Conflict Diamonds & The Kimberley Process
"Conflict Diamonds" means rough diamonds used by rebel movements or their allies to finance conflict aimed at undermining legitimate governments. - Kimberley Process Certification Scheme (KPCS)
Each year around US$12 billion of rough diamonds, mined from around the globe, are cut, polished and sold in a retail market worth nearly US$70 billion. The flow of transactions taking the diamonds from mine to market is known as 'the diamond industry pipeline'.
Australia is one of the world's largest producers of rough diamonds and is responsible for a large number of the diamonds sold into the pipeline each year. In 2006-07, Australia's exports of rough diamonds were $565 million.
During the 1990s, it became apparent that the industry pipeline was contaminated by diamonds - known as 'conflict diamonds' or 'blood diamonds' - that had been sold to finance African rebel movements. In response, the United Nations-backed Kimberley Process Certification Scheme was established to act as a worldwide certification scheme for rough diamonds.
The diamond trade affects the livelihoods of millions throughout the world. Unfortunately, a number of rebel movements in Africa exploited the nature of the diamond trade to finance their wars against legitimate governments and great hardship and misfortune was brought upon some of Africa's diamond-rich, but undeveloped, countries. The term 'conflict diamond' was popularised to describe the rough diamonds used to finance rebel groups. Angola, Sierra Leone, Liberia, Cote d'Ivoire (Ivory Coast) and the Democratic Republic of the Congo were all hurt by conflict diamonds.
The United Nations responded by placing embargoes on diamond exports from Angola, Sierra Leone and Liberia. Sanctions were introduced to stop countries accepting rough diamond imports from these countries that were not accompanied by a certificate confirming that the diamonds were mined legitimately and the proceeds from the sale were not being used to finance rebel activities. However, this export certification scheme was unsuccessful, as diamonds were being smuggled to neighbouring countries before being shipped to their destination.
While it was clear a certification scheme that applied to only a few countries could not work, it was thought that a scheme covering all diamond importing, exporting and producing countries could prove effective. This proposal, first aired in Kimberley, South Africa, gave rise to the Kimberley Process Certification Scheme - a joint initiative of governments, civil society and the diamond industry. The KPCS asked rough diamond exporters to attach a Kimberley Process certificate to their export shipments which would be verified by the importing countries' authorities when received.
The KPCS was endorsed by the UN General Assembly (UNGA), which in 2000 declared its support for 'the implementation of the certification scheme as soon as possible, recognising the urgency of the situation from a humanitarian and security standpoint.' The KPCS was also supported by the UN Security Council (UNSC) through UNSC Resolution 1459 (2003).

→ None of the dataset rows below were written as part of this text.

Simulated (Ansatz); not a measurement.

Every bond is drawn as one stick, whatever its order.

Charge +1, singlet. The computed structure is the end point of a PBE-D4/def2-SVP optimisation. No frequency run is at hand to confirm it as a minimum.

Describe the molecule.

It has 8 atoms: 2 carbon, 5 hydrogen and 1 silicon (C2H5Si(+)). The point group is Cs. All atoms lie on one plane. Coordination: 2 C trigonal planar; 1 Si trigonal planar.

The KPCS was officially launched by ministers in Interlaken, Switzerland in November 2002 and KPCS participants implemented the Scheme from the beginning of 2003. Australia is an original member of the KPCS.
Australia implements its KPCS obligations through customs legislation and regulations. Essentially, rough diamonds cannot be imported to, or exported from, Australia unless they are shipped in a tamper-resistant container accompanied by a Kimberley Process Certificate. The diamonds must be coming from, or on their way to, another KPCS participant country.
The KPCS requires participants to nominate importing and exporting authorities. In Australia, the Department of Industry, Tourism and Resources (DITR) has been designated as the export authority and the Australian Customs Service has been designated the import authority. Responsibility for the overall implementation of the KPCS in Australia lies with the Department of Foreign Affairs and Trade.
The Australian Government considers that the KPCS, in conjunction with other international efforts, has contributed to building peace in areas of long-standing conflict in Africa. The KPCS has enabled Australia to contribute to the development of a legitimate and sustainable worldwide trading regime in rough diamonds that includes Africa's many diamond-producing nations. The KPCS has resulted in more 'official' diamond exports and, consequently, higher government revenue for countries previously blighted by conflict diamonds. This helps construct sustainable peace.